Can someone that has decided humans did not land on the moon, explain to me how in 1994, this article appeared in the journal Science, and it includes data from French scientists that had been recording laser ranging measurements from reflectors left on the moon by numerous Apollo landings over a 20 year period ?

 

http://www.physics.ucsd.edu/~tmurphy/apollo/doc/Dickey.pdf

 

I mean, are you now claiming that France, Germany, Australia governments also were involved in this fake Apollo program since they all have been conducting laser ranging experiments on Apollo reflectors. Are you claiming that scientists not connected to NASA have continued to record false data from the early 1970's and knowingly submit false laser data for publication ? Are you claiming that the peer reviewers for the journal Science are also involved in this cover-up, or not intelligent enough to know what they review are false data--being somehow transmitted by NASA on the earth ?

 

From my perspective, 100% of the claims I have read on this forum that the Apollo missions did not occur are thus falsified (both logically and scientifically) by this single 1994 publication.

[JMJones0424]

Don't forget, India must now be included as a co-conspirator as well. Their first lunar orbiter, Chandrayaan-1, among many other accomplishments, managed to map the Apollo sites.

[Rade]

Don't forget, India must now be included as a co-conspirator as well.

Yes, thank you. But, why do I have the nagging feeling that someone will find conclusive evidence of a can of tomato soup in Figure 1 from the 1994 Science paper cited above :shrug:

[Buffy]

Until standard embeddable operating systems came along, every black box system was custom. People reused whatever code was lying around from the last project and modified it to provide the "operating system" and since the hardware was all hand built, the "complier" was too, and you did successive refinement to get it right.

Of course you do refinement until you get it right, but the code which is provided in the project is supposed to be working, and it isn't.

Well you were arguing that it *could not* work because of the *approach*, and now you're just avoiding the fact that your point has been disproven. How disingenuous.

 

Now as to "supposed to be working and it isn't": care to provide any proof that it does not? You're basing this on the simulators that you dismissed earlier in the thread as "fakes"? Or your perfect, expert's analysis of the source code along with your complete knowledge of both the actual hardware and the compiler tools?

Have you ever heard of Lisp? Are you not aware that in the days when Assembler ruled that virtually every program had self-modifying code *precisely* because of memory limits?

Yes I have heard of Lisp, but that doesn't excuse the errors I have seen; it's not minor errors, it's not code which is to be completed, it's very important errors, even with deadlock situations.

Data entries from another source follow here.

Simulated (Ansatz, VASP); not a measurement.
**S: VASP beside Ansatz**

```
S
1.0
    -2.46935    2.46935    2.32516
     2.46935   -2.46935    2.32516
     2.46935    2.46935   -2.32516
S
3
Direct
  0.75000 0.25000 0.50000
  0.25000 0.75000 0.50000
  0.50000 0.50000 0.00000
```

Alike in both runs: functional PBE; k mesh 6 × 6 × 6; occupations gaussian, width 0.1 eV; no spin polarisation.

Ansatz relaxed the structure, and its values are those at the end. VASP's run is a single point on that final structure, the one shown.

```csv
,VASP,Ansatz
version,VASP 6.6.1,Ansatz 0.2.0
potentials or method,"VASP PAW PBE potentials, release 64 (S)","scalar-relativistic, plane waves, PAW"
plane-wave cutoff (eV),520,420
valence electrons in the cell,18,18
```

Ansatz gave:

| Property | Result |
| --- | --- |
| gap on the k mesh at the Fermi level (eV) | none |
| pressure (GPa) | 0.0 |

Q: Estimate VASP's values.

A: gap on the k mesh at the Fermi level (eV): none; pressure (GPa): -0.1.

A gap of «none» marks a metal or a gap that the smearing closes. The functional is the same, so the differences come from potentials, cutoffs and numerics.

No, actually you did not point out any *actual* deadlock situations, you only described a theoretical issue of a simple computer architecture making it possible to reach a deadlock situation. You did not point out specific places in the code where program code could possibly induce one. I was pointing out the actual and common techniques used to deal with your theoretical objection and you've completely ignored it.

 

Again, you're not even trying to address the issues I've presented and devolved into a tedious and unsupported rambling about "there are errors in the code."

..and you program around it. Do you know how many of these systems had instruction manuals with pages that ended with "...and if that happens, hit the reset button?"

Oh come one, you hit the reset button, and the program locks again because it enters the same deadlock situation; if you keep resetting the computer, I doubt it will be any use.

In a system with real-time inputs? Shirley, you jest.

 

Such systems are almost entirely non-deterministic, and error conditions are often caused by one-time glitches sensor input. If you "doubt it would be of any use" then why are they so common?

 

From here it again does not sound like you have any real-world experience with such systems in spite of your claims to the contrary:

I know what dealing with the real world means, that's what I'm doing all day long in my job. I have even worked on an embarked missile guiding program in the seventies, and on helipcoter stabilization, so I know what dealing with the real world means, but that's not what I see in the AGC.

Cool! Please let me know what helicopter that was....

When an interrupt service routine is triggered, not only the program counter is saved, which is a normal operation, but furthermore the instruction which was about to be executed is also saved into a special register "BRUPT", and this is not normal at all!

Why? Because this instruction will anyway be executed upon return of the interrupt routine, so why save it? It's useless and takes CPU cycles for nothing; it doesn't make any sense.

...and this is why I was trying to explain to you what self-modifying code was above, and why it becomes obvious that you have no grasp of this programming concept since you passed right over it without any hint that you understood.

 

This is perfectly logical if you expect the programmer to possibly modify code on the fly, because you may want to optionally override the modification (which by the way is a technique for building recursion without a stack).

 

Again if you had any real familiarity of the way it was done back in the old days, you'd understand this.

The "DV" instruction divides the pair of CPU registers A and L by a data of which the memory address is given on 12 bits.

The problem with this instruction is that it works according two different modes (divide the pair A&L by a single precision value or by a "double length 1s complement integer" pointed to by the memory location), but absolutely nothing tells the CPU what mode to use, since there is just the instruction and the memory location and no additional information.

The CPU must be extralucid to determine what mode to use!

That's because there's no need to tell the CPU anything. If you go back and read the documentation you include on your own website, its an issue of interpretation by the programmer: the nature of the way the instruction works turns out to be exactly the same bits.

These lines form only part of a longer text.